President Clinton had nothing to do with this tragedy, a fact that I imparted to my conservative source who was in touch with the makers of the list. Yet, several months later when an updated list was sent my way, the same "mystery" was still there.
In other words, the list creators were not interested in fairness toward Clinton or the merits of any one case. They understood that it was the cumulative number of cases that sent the desired propaganda message, building up a suspicion that Clinton was a murderer. Then, anyone who challenged the methodology and pointed to the absence of any real proof could be dismissed as a "Clinton apologist."

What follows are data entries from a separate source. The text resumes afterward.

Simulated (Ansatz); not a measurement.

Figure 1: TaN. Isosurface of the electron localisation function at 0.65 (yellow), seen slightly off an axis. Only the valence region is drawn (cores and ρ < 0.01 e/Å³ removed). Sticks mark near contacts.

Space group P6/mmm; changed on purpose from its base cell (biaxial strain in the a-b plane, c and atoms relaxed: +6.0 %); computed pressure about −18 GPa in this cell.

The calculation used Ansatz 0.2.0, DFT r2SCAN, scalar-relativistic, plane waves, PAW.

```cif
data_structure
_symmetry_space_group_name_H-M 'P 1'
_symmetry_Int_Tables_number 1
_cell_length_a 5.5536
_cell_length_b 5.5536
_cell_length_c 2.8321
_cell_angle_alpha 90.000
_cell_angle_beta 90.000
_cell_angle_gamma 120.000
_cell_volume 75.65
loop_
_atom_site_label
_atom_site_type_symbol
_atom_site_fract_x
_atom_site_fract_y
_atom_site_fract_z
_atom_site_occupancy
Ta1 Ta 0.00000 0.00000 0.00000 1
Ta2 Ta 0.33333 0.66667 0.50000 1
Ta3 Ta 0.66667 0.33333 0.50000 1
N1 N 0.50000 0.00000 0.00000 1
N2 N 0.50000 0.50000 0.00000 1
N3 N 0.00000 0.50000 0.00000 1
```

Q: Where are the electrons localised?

Stephanopoulos saw these tactics up close in the 1990s. I even met with him once at his White House office to discuss this pattern of right-wing conspiracy-mongering. But now he is practicing the same tactics against Putin and Trump.
The WMD Scam
In the early 2000s, a similar technique was used to trick the U.S. intelligence community into buying into the falsehoods about Iraq's Saddam Hussein hiding stockpiles of WMD and reviving a nuclear-weapons program. Then, it was a case of the Iraqi National Congress funneling a series of Iraqi "defectors" into the CIA with well-rehearsed tales about supposed first-hand knowledge of Hussein's trickery.
As at least 19 "defectors" walked in, the CIA analysts succeeded in debunking some of them, but the sheer number -- combined with heavy White House pressure to find "proof" of its WMD claims -- led the analysts to begin accepting the allegations as true. Only after the U.S. invasion of Iraq in 2003 did the CIA analysts realize that they had been had by an organized effort at fabrication. [See Consortiumnews.com's "Chalabi's Legacy of Lies."]
Given the U.S.-inflicted havoc on Iraq, Afghanistan and a wide variety of other countries -- including a large number of civilian deaths -- the rest of Stephanopoulos's tirade toward Trump on Sunday was instructive about other deep-seated biases of Official Washington and its compliant mainstream media.
Though a key principle of journalism is objectivity, Stephanopoulos made it clear that he was part of Official Washington's team, decrying Putin "when he backs our adversaries like [Syrian President] Bashar Assad, when he backs Iran, when he invades Ukraine." He then asked Trump, "Is it wise to be praising our adversaries and alienating our allies?"
Stephanopoulos added, "you said, 'I think our country does plenty of killing too.' What killing are you talking about there, ordered by the United States government?"
Trump answered: "Well, take a look at what we're doing in the Middle East. We went into Iraq. We shouldn't have. You know that I was opposed to going into Iraq many years ago. In 2003/2004 there were headlines in Reuters that Trump is opposed to the war, because you're going to destabilize the Middle East.
"I said, if you do this, you'll destabilize the Middle East and Iran will take over. Very simple, Iran will take over Iraq. That's exactly what's happening. And on top of that we have ISIS, which is another problem and another complicating factor. Now, we should have never gone into Iraq. When we left, we made a mistake.
"We made a big mistake with Libya. We've destabilized all these places. We now have a migration with thousands and hundreds of thousands and even millions of people that don't know where they're going. I mean it's a terrible thing. We have been run by incompetent people, incompetent politicians. They don't know -- and that's probably why I'm leading so high in the polls because people are tired of seeing very, very stupid and very, very incompetent people running our country into the ground.
"In the meantime, we owe $19 trillion, soon going to be $21 trillion and we better get our act together fast, George, because our country is going down if we don't."
In stunned disbelief, Stephanopoulos shot back with the old "moral equivalence" argument that was developed by CIA propagandists and neoconservatives during the Reagan administration to justify U.S.-backed slaughters in Central America and elsewhere: "Your comments seem to suggest some moral equivalence for the United States and Russia. Is that what you believe?"
Trump: "I'm not saying anything. I'm saying, when you say a man [Putin] has killed reporters, I'd like you to prove it. And I'm -- I'm saying it would be a terrible thing if it were true, but I have never seen any information or any proof that he killed reporters, George. You're just saying, he killed reporters. You and other people tell me he killed reporters. I don't know that he killed reporters. I haven't seen it. If he did, I think it's despicable. I think it would be horrible. But you're making these accusations and I don't -- I don't see any proof. And, by the way, he totally denies that he kills reporters. He totally denied it."